LG Electronics India Pvt. Ltd. vs. ACIT (ITAT Delhi)

Explanation 10 of clause (1) to section 43 of the Income Tax Act, 1961 (‘the Act’ for short) explains that where a portion of the cost of an asset acquired by the assessee has been met directly or indirectly by the Central Government or a State Government or any authority established under any law or by any other person, in the form of a subsidy or grant or reimbursement (by whatever name called), then, so much of the cost as is relatable to such subsidy or grant or reimbursement shall not be included in the actual cost of the asset to the assessee. It has been, also, provided that where such subsidy or grant or reimbursement is of such nature that it cannot be directly relatable to the asset acquired, so much of the amount which bears to the total subsidy or reimbursement or grant the same proportion as such asset bears to all the assets in respect of or with reference to which the subsidy or grant or reimbursement is so received, shall not be included in the actual cost of the asset to the assessee.

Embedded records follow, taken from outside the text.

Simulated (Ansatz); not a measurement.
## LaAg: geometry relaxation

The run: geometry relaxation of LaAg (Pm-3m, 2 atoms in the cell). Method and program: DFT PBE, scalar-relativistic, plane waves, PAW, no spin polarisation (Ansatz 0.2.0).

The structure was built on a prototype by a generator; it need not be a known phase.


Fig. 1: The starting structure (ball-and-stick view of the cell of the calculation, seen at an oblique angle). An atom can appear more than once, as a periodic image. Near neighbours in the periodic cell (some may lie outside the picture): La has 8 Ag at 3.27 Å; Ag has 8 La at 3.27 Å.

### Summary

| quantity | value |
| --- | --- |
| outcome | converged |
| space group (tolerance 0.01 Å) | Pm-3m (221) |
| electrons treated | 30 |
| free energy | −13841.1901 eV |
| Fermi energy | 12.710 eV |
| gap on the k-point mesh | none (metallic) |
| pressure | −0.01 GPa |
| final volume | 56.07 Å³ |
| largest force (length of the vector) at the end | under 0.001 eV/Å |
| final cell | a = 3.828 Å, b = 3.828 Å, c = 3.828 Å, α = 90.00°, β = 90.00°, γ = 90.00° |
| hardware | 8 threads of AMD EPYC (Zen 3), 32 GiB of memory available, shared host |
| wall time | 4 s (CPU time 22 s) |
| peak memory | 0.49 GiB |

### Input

Recently, in an appeal before Delhi ITAT in respect of AY. 2008-09, LG Electronics India Pvt. Ltd. vs. ACIT [ITA No.2163/Del/2015, decided on 19.04.2017], briefly, the facts of the case were that a return declaring total income of Rs.337.00 crore and odd was filed by the assessee on 25.9.2008. Assessment was completed under section 143(3) read with section 144C of the Act on 27.11.2012 at a total income of Rs.654.97 crore. During the year under consideration, the assessee received, inter alia, subsidy amounting to Rs.49,38,00,503/- from the Government of Maharashtra which was treated as a capital receipt not chargeable to tax. The Assessing Officer(AO), while framing the assessment, accepted the treatment given to it by the assessee. However, the CIT, invoking jurisdiction under section 263 of the Act, came to hold that such subsidy received from the Government of Maharashtra was a revenue receipt and hence chargeable to tax. Characterizing the assessment order as erroneous and prejudicial to the interests of the Revenue, he revised the assessment order and directed the AO to include the amount of such subsidy in the total income. The assessee thereupon filed appeal before Delhi ITAT.